I hope this long article will help you better understand and tune your ForgeRock Directory Servers for search performances. Please let me know how it goes.

Better index troubleshooting with ForgeRock DS / OpenDJ

Many years ago, I wrote about troubleshooting indexes and search performances, explaining the magicdebugSearchIndex” operational attribute, that allows an administrator to get from the server information about the processing of indexes for a specific search query.

The returned value provides insights on the indexes that were used for a particular search, how they were used and how the resulting set of candidates was built, allowing an administrator to understand whether indexes are used optimally or need to be tailored better for specific search queries and filters, in combination with access logs and other tools such as backendstat.

In DS 6.5, we’ve made some improvements in the search filter processing and we’ve changed the format of the debugSearchIndex value to provide a better reporting of how indexes are used.

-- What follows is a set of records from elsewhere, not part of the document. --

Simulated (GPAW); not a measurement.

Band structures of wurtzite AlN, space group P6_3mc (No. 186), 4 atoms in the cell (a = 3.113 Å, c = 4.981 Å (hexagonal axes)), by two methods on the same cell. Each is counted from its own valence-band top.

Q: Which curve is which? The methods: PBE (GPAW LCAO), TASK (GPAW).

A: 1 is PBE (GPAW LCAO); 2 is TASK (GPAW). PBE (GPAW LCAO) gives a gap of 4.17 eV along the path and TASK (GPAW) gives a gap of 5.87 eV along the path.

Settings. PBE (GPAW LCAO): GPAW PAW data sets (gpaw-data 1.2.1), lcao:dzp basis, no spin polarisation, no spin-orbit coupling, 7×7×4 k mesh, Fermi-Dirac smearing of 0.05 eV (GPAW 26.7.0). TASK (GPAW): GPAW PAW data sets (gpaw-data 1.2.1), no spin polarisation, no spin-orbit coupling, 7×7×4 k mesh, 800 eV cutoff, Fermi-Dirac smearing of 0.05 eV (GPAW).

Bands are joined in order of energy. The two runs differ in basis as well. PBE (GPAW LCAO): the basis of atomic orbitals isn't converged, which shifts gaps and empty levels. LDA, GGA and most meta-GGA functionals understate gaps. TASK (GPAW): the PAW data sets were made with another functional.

The new format is now JSON based, which allow to give it more structure and all could be processed programatically. Here are a few examples of output of the new debugSearchIndex attribute values.

$ bin/ldapsearch -h localhost -p 1389 -D "cn=directory manager" -b "dc=example,dc=com" "(&(cn=*Den*)(mail=user.19*))" debugsearchindex
Password for user 'cn=directory manager': *********

dn: cn=debugsearch
debugsearchindex: {"filter":{"intersection":[{"index":"mail.caseIgnoreIA5SubstringsMatch:6", "exact":"ser.19","candidates":111,"retained":111},{"index":"mail.caseIgnoreIA5SubstringsMatch:6", "exact":"user.1","candidates":1111,"retained":111},
{"filter":"(cn=*Den*)", "index":"cn.caseIgnoreSubstringsMatch:6",
"range":"[den,deo[","candidates":103,"retained":5}], "candidates":5},"final":5}

Let’s look at the debugSearchIndex value and interpret it:

{
"filter": {
"intersection": [
{
"index": "mail.caseIgnoreIA5SubstringsMatch:6",
"exact": "ser.19",
"candidates": 111,
"retained": 111
},
{
"index": "mail.caseIgnoreIA5SubstringsMatch:6",
"exact": "user.1",
"candidates": 1111,
"retained": 111
},
{
"filter": "(cn=*Den*)",
"index": "cn.caseIgnoreSubstringsMatch:6",
"range": "[den,deo[",
"candidates": 103,
"retained": 5
}
],
"candidates": 5
},
"final": 5
}

The filter had 2 components: (cn=*Den*) and (mail=user.19*). Because the whole filter is an AND, the result set is an intersection of several index lookups. Also, both substring filters, but one is a substring of 3 characters and the second one a substring of 7 characters. By default, substring indexes are built with substrings of 6 characters. So the filters are treated differently. The server optimises the processing of indexes so that it will try to first to use the queries that are the most effective. In the case above, the filter (mail=user.19*) is preferred. 2 records are read from the index, and that results in a list of 111 candidates. Then, the server use the remaining filter to narrow the result list. Because the string Den is shorter than the indexed substrings, the server scans a range of keys in the index, starting from the first key match “den” and stopping before the key that matches “deo”. This results in 103 candidates, but only 5 are retained because they were parts of the previous result set. So the result is 5 entries that are matching these filters.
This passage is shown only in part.